Hi everyone, I'm not exactly teaching, I just started going in on birthdays, or when I could, to read stories, do some songs. So the ages keep changing, sometimes too quick. Any tips how to stop that?They're presently 6 and 8, and go to M.L. King Elementary in Louisville, a magnet for performing arts, and for Gifted--a double magnet. I haven't tried what a compass does in there, might spin. But when they started there I knew I'd have to get better--at a previous school I went in and the kids listened, here they stood up dancing, chiming in with harmonies on The Lion Sleeps Tonight. Yikes. The school is all the way to the west end, which in Louisville is generally black, and it's sort of inner-city, for Louisville, at least. Many people where I live seem not to know of it or not to consider it.

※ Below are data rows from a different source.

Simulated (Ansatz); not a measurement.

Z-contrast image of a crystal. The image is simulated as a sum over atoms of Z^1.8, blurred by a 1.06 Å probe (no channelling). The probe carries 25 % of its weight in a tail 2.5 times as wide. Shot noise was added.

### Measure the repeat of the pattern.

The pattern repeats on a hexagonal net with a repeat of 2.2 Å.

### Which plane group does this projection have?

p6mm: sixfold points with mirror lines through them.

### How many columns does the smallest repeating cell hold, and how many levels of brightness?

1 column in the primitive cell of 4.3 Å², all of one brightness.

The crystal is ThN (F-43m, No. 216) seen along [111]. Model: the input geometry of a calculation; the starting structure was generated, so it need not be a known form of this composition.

The comments about minor keys and happied-up music are interesting, because one of the things that got me interested in re-writing lyrics was that I thought the kids responded to the mood of a tune readily, but I didn't find a lot of lyrics that seemed to fit topics of importance to kids to the deeper moods and feelings. Maybe that's why The Juniper Tree strikes me so strongly--as I take it to be about a young girl saddened to see her older sister grow toward marriage, but putting a brave face on it. It kills me. Not that I've done anything remotely as good, mostly I do jokey things, get ideas from my kids.
Nobody enjoys personification (or animism?) more than my little boy, for example, so I'm thinking of doing Dear Prudence as a song about a Pet Kiwi. (They don't live long in captivity, sadly.)
Susan I'm sorry I haven't got back to you on Menc, but I haven't found my # yet. My kids used to do Kindermusic classes, and that may be something to look into also, though it's a bit programatic, we had one teacher who approached it more with her own spin than some others did. I know very much what you mean about the professionalisation of approaches--my wife is involved in arts education research. It's sometimes very frustrating, even horrifying for her as an artist (dance & drama), to see ideas lose their whole intention in the process of being formulated and defined. One can only hope that the teachers who wind up using it take it as a filing system of ideas, and don't let the mere intellectual armature take over the real process.